STAD29 Assignment 1

Packages

library(tidyverse)
library(broom)
library(marginaleffects)

Rolling a lawn

Lawn rolling is a maintenance technique developed to flatten the top one to two inches of soil surfaces (of an area of grass), rendering them smooth and level. Steel or polyurethane drums or cylinders, filled with water or sand, are pulled by hand or towed to flatten irregularities caused by frost heaving or to smooth out high-traffic areas. Source.

In determining the weight of roller to use, we are interested in the relationship between the weight of the roller (in tonnes) and the amount it compresses the lawn (“depression”, in millimetres), under dry conditions. The data are in http://ritsokiguess.site/datafiles/roller.csv.

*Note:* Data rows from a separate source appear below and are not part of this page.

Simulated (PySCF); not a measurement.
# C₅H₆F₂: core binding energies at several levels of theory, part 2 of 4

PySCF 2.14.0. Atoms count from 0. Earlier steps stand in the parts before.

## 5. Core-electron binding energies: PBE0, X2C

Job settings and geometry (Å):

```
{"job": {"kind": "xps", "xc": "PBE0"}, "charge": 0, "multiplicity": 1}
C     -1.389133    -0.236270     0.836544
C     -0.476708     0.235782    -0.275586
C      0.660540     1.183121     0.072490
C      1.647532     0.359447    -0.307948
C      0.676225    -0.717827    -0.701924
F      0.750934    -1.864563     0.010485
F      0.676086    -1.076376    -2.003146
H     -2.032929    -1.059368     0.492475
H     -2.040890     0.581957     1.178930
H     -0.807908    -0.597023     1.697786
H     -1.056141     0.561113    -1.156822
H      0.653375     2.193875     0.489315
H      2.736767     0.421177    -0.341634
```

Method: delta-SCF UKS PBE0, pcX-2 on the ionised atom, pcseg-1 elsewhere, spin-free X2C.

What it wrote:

(1 point) Read in and display the data (there are only ten observations).

As usual:

my_url <- "http://ritsokiguess.site/datafiles/roller.csv"
roller <- read_csv(my_url)

Rows: 10 Columns: 2
── Column specification ────────────────────────────────────────────────────────
Delimiter: ","
dbl (2): weight, depression

ℹ Use `spec()` to retrieve the full column specification for this data.
ℹ Specify the column types or set `show_col_types = FALSE` to quiet this message.

roller

I called the dataframe roller.

Source: the roller dataset from the DAAG package, used as is.

Extra: if you are a fan of the game of cricket, you will know about the use of a roller in preparing the pitch. The idea is that a cricket pitch should be smooth, so that the bounce of the ball off the surface is consistent (and safe for the batter), but also the surface should be compacted and hard (so that there is pace and bounce for the bowlers). Cricket groundstaff know how to use rollers of the appropriate weight to achieve this. Source. During a match, the captain of the team that is about to bat may also request that the pitch be rolled (if they think it will make the pitch better for batting on).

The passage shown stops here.